That persistence paid off. Before the sun rose, Yuan and Herszenhorn learned from a source the Corporation would soon release a statement in support of Gay. At around 4 a.m., the reporters published their story to the Crimson’s news site and posted the scoop on X.

“We didn’t get a lot of sleep that night. It was a bit brutal, but it was worth it,” said Herszenhorn, 21. “It was really tough to think about anything else when we knew that [Gay’s] fate was currently being decided. So we kept trying to get the story.”

That mix of determination and depth of sourcing churned out a streak of exclusives on Harvard's leadership saga, with the Crimson scooping local and national publications again and again.

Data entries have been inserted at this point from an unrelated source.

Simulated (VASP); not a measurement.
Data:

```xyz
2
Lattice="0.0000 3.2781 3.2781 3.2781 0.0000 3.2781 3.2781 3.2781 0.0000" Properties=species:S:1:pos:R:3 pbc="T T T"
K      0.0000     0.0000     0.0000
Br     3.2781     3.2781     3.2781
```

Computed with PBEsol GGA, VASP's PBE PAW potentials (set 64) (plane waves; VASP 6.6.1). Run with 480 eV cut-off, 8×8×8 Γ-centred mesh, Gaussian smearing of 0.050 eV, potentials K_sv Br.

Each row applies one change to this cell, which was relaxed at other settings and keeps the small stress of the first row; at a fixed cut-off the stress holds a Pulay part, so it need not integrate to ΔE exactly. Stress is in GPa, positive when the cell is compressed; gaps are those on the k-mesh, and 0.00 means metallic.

The eminent campus newspaper, which publishes online stories five days a week and a weekly print edition, is entirely student-run and editorially independent from the university. As a donations-based nonprofit, it is much more financially secure than most college newspapers. Many of its staffers spent their break working long hours — all in a volunteer, extracurricular capacity.

Elias Schisgall, co-associate managing editor for the Crimson, works on his laptop. (Courtesy The Harvard Crimson)
Elias Schisgall, co-associate managing editor for the Crimson, works on his laptop. (Courtesy The Harvard Crimson)

The Crimson’s breakthroughs were remarkable without even considering the competing demands of exams and winter recess, or how the young journalists might grapple with processing the fast-moving updates as students.

“What’s been going on at Harvard this past year — but especially since October — has definitely been, you know, surreal to live through,” said Elias Schisgall, a junior and co-associate managing editor of the Crimson. “It's a really intense and historic moment for Harvard, and I think that that's not lost on us as students in addition to being journalists.”

Gay, the university’s first Black and only second woman president in its nearly 400-year history, stepped down after just six months in office. Expected to lead Harvard for well over a decade, her selection by the Harvard Corporation after an abbreviated search was heralded as a triumph and watershed moment for the university.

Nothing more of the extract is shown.